SEX life not up to scratch? Wondering which one of you is to blame? Take our quiz and find out.
How long does it last?
A) About five minutes. No point in fannying about for longer, especially if the snooker is starting soon. Oddly, though, she always disappears to the bathroom straight afterwards for a while, before coming out looking much more relaxed. Can’t imagine what she’s getting up to in there.
B) God, ages, I can keep going for nearly an hour sometimes. That’s what women love, isn’t it, a lengthy, Tantric-esque performance? I’m like Sting, only without the lute, or the money.
Much foreplay?
A) What, cunnilingus and all that? No, waste of everyone’s time if you ask me. Get in, get out, don’t f**k about, that’s my motto. Life’s too short to spend it with your tongue up someone’s genitals.
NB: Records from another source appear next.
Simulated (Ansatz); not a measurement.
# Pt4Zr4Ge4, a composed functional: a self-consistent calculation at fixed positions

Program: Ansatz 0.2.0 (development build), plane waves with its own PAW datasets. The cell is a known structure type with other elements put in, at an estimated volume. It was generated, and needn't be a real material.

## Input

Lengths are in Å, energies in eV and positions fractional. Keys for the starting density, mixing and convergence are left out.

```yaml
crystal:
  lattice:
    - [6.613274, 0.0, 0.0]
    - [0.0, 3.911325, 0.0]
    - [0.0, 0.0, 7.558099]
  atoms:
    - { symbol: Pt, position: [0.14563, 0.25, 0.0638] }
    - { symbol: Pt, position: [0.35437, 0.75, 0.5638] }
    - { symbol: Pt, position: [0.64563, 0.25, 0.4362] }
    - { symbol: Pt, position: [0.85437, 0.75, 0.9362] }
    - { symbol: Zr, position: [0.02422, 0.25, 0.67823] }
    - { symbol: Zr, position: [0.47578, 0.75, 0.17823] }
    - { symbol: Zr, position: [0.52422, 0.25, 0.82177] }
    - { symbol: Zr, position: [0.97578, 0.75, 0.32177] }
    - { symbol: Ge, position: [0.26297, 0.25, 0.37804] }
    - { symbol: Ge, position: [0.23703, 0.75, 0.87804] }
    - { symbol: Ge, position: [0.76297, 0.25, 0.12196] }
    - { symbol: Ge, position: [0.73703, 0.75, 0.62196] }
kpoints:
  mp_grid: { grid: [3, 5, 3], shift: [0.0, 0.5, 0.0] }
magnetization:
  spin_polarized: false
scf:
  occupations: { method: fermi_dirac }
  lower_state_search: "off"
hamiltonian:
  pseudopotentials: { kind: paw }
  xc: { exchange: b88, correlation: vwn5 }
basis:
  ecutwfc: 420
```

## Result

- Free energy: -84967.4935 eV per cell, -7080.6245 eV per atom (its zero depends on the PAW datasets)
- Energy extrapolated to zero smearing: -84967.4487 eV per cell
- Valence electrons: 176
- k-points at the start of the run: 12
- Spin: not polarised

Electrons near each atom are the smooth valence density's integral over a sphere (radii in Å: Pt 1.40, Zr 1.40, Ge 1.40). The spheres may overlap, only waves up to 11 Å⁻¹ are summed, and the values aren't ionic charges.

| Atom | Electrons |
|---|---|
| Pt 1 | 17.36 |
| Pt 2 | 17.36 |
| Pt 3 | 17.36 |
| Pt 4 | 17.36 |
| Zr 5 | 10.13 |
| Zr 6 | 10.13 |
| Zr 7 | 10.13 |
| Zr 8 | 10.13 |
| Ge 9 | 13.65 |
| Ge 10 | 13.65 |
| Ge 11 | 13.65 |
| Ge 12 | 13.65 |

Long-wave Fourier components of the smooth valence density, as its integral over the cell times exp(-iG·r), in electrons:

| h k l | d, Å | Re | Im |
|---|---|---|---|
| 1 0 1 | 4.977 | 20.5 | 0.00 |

B) Loads. I can spend at least half an hour stroking and probing before getting to the main event, a bit like the support band before the headliner. I sometimes catch her looking at her watch. I guess she’s just astonished by how long I can lovingly spend pleasuring her.
The delicate issue of length?
A) Pretty sure I’m the standard six inches like every other man. It does look a bit less, but that’s probably the angle I’m viewing it from. She’s never complained but then she does avoid looking at it too closely.
B) The whole nine inches, which I know for a fact from the cock measuring contests we have in the shower after rugby matches. You know, before we all do that hilariously funny helicoptering thing.
Do you try different positions?
A) No, just missionary. Doggy-style is best left to the animals and as for her going on top, tried it once, didn’t like it. I got annoyed because I wasn’t the one in the driving seat, like when she insists on driving to Tesco because I keep pranging the car on the bollards.
B) You name it, we do it. We make the Karma Sutra look like an introductory pamphlet. She says her favourite is Reverse Cowgirl because she doesn’t have to look my face, but that’s just a fun joke.
Does it always result in orgasm?
A) Yes, every time. Well, for me, at least. I don’t ask her, as I know women only like to discuss such things when they’ve drank too much wine with their terrifying friends.
B) Absolutely. I could give her multiple orgasms but she says there’s no need as ‘doing it once is more than enough with you’. Which is a major compliment, right?
ANSWERS
Mostly As. It’s you, you needle-dicked, premature-ejaculating coital car crash. The only reason she hasn’t left is because the thought of having to move house is marginally worse than the thought of staying with you forever.
Mostly Bs. It’s still you. Your endless, studly thrusting leaves her red raw and your obsession with bizarre, impractical positions makes her feel like she’s undergoing trials for the GB gymnastics team. Why else do you think she seems to suffer from so many sudden headaches the minute you start unbuttoning your jeans?